A new member of Jose Carillo’s English Forum who goes by the username Na30r made this quintessentially polite request: “If you don’t mind please explain the ‘reducing of adverb clauses.’” When someone makes a request in such nuanced English, I feel obliged to answer no matter how tough and demanding the question might be, so here goes my answer to NA30r’s question:

The reduction of an adverb clause is a way of streamlining a sentence by knocking off the formal subject of the adverb clause to make it an adverb phrase instead. To make the sense of this statement, however, we need to first clearly distinguish between an adjective clause and an adjective phrase, on one hand, and an adverb clause and adverb phrase, on the other.

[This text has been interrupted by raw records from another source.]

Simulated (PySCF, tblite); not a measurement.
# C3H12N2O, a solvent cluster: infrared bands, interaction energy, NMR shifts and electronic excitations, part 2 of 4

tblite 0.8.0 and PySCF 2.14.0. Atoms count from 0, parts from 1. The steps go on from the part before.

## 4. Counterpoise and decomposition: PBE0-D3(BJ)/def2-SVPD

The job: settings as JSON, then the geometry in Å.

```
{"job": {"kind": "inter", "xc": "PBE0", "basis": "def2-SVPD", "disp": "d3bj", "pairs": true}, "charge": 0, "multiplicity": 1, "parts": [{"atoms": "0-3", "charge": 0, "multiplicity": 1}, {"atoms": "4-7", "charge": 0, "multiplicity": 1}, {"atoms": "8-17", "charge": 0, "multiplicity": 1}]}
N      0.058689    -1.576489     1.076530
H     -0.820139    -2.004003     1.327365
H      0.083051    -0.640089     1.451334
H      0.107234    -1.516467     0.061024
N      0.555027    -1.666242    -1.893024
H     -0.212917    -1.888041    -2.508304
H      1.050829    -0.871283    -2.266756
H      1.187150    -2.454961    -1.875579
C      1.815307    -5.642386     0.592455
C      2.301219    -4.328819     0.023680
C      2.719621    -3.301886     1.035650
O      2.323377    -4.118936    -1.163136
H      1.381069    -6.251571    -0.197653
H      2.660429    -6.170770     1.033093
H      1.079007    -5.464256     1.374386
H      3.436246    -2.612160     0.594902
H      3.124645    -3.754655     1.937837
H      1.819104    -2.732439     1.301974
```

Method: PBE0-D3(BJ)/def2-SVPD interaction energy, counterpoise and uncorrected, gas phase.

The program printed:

Recall that adjective clauses are those extended modifiers that give us more details about nouns. They are usually introduced by the relative pronouns “that,” “which,” “who,” “whom,” “whose,” or “where,” which then links the details to the main clause. For instance, in “The case that is being heard in the trial court is for child custody,” the adjective clause is “that is being heard in the trial court.” This kind of adjective clause using the relative pronoun “be” can be reduced by dropping “that is” to yield this adjective phrase: “being heard in the trial court.” The sentence then takes this simpler and more concise form: “The case being heard in the trial court is for child custody.”

In contrast to adjective clauses, adverb clauses are those extended modifiers of verbs and verb phrases that give us the details and circumstances of the action done by them, particularly in terms of time and duration. Adverb clauses come complete with a subject and a verb, as “while we were dancing” in this sentence: “While we were dancing, we talked about old times.” Adverb phrases, on the other hand, only have either a subject or a verb, as in this sentence: “While dancing, we talked about old times.” In contrast to the adverb clause “while we were dancing,” the adverb phrase “while dancing” states the same action but does away with the doer of the action. The basic way to reduce an adverb clause is therefore to knock off its formal subject, thus making it an adverb phrase with essentially the same meaning.

Now let’s take up the three possible ways of reducing an adverb clause into an adverb phrase:

(1) Reduction of adverb clauses in sentences involving same-time actions. When an adverb clause is introduced by “while” or “when,” it can be reduced by dropping both the subject and the form of “be” that goes with it. We already took up earlier how this is done for an adverb clause introduced by “while.” For adverb clauses introduced by “when,” as in “When he is in the Philippines, he always visits Boracay,” both the subject “he” and the verb “is” can be dropped to reduce the sentence to “When in the Philippines, he always visits Boracay.”
 
(2) Reduction of “when” and “while” adverb clauses that use an active verb instead of “be.” This can be done by changing the active verb in the adverb clause to its “-ing” form. For instance, “While I was flying that plane, I saw sparks on the left wing” can be reduced to “While flying that plane, I saw sparks on the left wing.” Sometimes, “while” or “when” can be dropped as well:“Flying that plane, I saw sparks on the left wing.”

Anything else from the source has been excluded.